Concurrency
Last modified by chrisby on 2024/06/02 15:15
Objects are abstractions of processing, threads are abstractions of timing.
Why Concurrency?
- Concurrency is a decoupling strategy. The what is decoupled from the when.
- Concurrency is can improve the throughput and structure of an application.
Why Not Concurrency?
- Unclean: It is hard to write clean concurrent code, and it is harder to test and debug.
- Design Changes: Concurrency doesn't always improve performance behavior and but it always requires fundamental design changes.
- Extra Management: Concurrency demands a certain amount of management effort, which degrades performance behavior and requires additional code.
- Complexity: Proper concurrency is complex, even for simple problems.
- Unreproducible: Concurrency bugs are usually not reproducible; therefore, they are often written off as one-time occurrences (cosmic rays, glitches, etc.) rather than treated as true defects, as they should be.
- Side-Effects: When threads access out-of-sync data, incorrect results may be returned.
Defensive Concurrency Programming
- Single-Responsibility Principle
- Separation of code: Changes to concurrent code should not be mixed with changes to sequential code. Therefore, you should separate the source code of sequential and concurrent code.
- Separation of change: Concurrent code has special problems that are different, and often more serious, than sequential code. This means that concurrent and sequential code should be changed separately, not within the same commit, or even within the same branch.
- Principle of Least Privilege: Limit concurrent code to the resources it actually needs to avoid side effects. Minimize the amount of shared resources. Divide code blocks and resources into smaller blocks to apply more granular, and therefore more restrictive, resource access.
- Data Copies: You can sometimes avoid shared resources by either working with copies of data and treating them as read-only, or by making multiple copies of the data, having multiple threads compute results on them, and merging those results into a single thread. It is often worth creating multiple objects to avoid concurrency problems.
- Independence: Threads should be as independent as possible. Threads should not share their data or know anything about each other. Instead, they should prefer to work with their own local variables. Try to break data into independent subsets that can be processed by independent threads, possibly in different processes.
Basic Knowledge
Before starting to write concurrent code, get familiar with the following basics:
- Libraries: Use the thread-safe collections provided. Use non-blocking solutions if possible. Be aware multiple library classes are not thread safe.
- Concepts: Mutual Exclusion, Deadlock, Livelock, Thread Pools, Semaphore, Locks, Race Condition, Starvation,
- Patterns: Producer-consumer, Reader-Writer
- Algorithms: Study common algorithms and their use in solutions. For example, the Dining Philosophers problem.
Synchronized Methods
Synchronized means that only one thread can access a method at a time to prevent side effects.

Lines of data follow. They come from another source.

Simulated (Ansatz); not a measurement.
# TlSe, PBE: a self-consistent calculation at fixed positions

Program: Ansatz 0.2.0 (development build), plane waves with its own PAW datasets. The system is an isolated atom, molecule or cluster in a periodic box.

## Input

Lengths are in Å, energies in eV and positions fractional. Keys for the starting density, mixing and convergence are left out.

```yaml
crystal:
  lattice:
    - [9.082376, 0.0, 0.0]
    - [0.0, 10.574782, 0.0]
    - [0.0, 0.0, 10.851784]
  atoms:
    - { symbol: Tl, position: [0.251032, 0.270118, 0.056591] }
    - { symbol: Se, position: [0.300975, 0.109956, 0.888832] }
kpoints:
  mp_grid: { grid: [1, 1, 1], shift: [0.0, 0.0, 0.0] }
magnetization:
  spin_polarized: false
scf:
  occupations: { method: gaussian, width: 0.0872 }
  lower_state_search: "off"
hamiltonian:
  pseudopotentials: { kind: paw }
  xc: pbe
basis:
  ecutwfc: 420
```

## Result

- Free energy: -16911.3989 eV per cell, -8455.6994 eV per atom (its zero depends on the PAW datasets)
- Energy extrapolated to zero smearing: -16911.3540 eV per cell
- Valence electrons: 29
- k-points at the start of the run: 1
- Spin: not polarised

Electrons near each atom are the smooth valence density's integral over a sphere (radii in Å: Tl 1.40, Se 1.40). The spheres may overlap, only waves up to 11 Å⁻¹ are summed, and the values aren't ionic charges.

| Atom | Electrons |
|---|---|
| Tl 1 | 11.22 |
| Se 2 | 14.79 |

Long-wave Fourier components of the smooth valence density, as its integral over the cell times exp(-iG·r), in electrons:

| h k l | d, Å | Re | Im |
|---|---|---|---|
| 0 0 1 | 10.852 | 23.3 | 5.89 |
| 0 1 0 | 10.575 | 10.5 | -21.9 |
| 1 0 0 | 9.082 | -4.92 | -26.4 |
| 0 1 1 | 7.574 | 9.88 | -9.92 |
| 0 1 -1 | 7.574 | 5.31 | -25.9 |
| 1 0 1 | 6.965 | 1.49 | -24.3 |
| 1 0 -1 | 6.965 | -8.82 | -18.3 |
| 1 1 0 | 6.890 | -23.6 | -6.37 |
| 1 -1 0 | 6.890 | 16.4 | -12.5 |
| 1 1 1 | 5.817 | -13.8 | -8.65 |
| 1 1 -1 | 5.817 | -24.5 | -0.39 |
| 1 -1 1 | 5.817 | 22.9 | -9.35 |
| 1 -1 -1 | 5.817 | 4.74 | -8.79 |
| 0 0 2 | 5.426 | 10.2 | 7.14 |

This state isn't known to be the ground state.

- Avoid dependencies between synchronized methods: In concurrent code, such dependencies, such as when one synchronized method calls another, can cause subtle bugs like deadlocks and performance issues.
- Avoid applying more than one method to a shared object. If this is not possible, you have three options:
- Client-based locking: The client locks the server, calls all the server methods, and then releases the lock.
- Server-based locking: Create a method in the server that locks the server, calls all the methods, and then unlocks the server. A client can now safely call this new method.
- Adapted Server: Create an intermediate component to perform the lock. This is a variant of server-based locking when the original server cannot be changed. Ideally, one would use thread-save collections and implements them behind extended interfaces.
- Server-based locking is preferred over client-based locking. With server-based locking, the class used takes care of the internal locking, so the user has nothing else to worry about. With client-based locking, the user has to implement locking manually, which makes the approach error-prone and difficult to maintain.
- Keep synchronized sections small. Locks are expensive because they add administrative overhead and delay. On the other hand, critical sections need to be protected. Critical sections are pieces of code that will only run correctly if they are not accessed by multiple threads at the same time. Keeping synchronized sections small avoids both problem. Only use it for small, critical code sections.
Miscellaneous
- Performance: When a performance bottleneck is detected in an application, the cause can be I/O or CPU. Increasing the number of threads will show which of the two is the actual bottleneck, see this article.
- Stress Testing: A common type of test that determines the maximum throughput of an application by sending a large number of requests and examining the response times.
- Execution Paths: Always consider the concept of different execution paths. The amount of possible interleaving of instructions that are processed by at least two threads. For example, objects with mutable states could unintentionally cause different results doing the same operation twice.
- Write Shutdown Code Early: Shutting down an application requires the safe termination of all concurrent processes. Writing shutdown code is difficult. Writing shutdown code early is cheaper than writing it later. Study the available algorithms.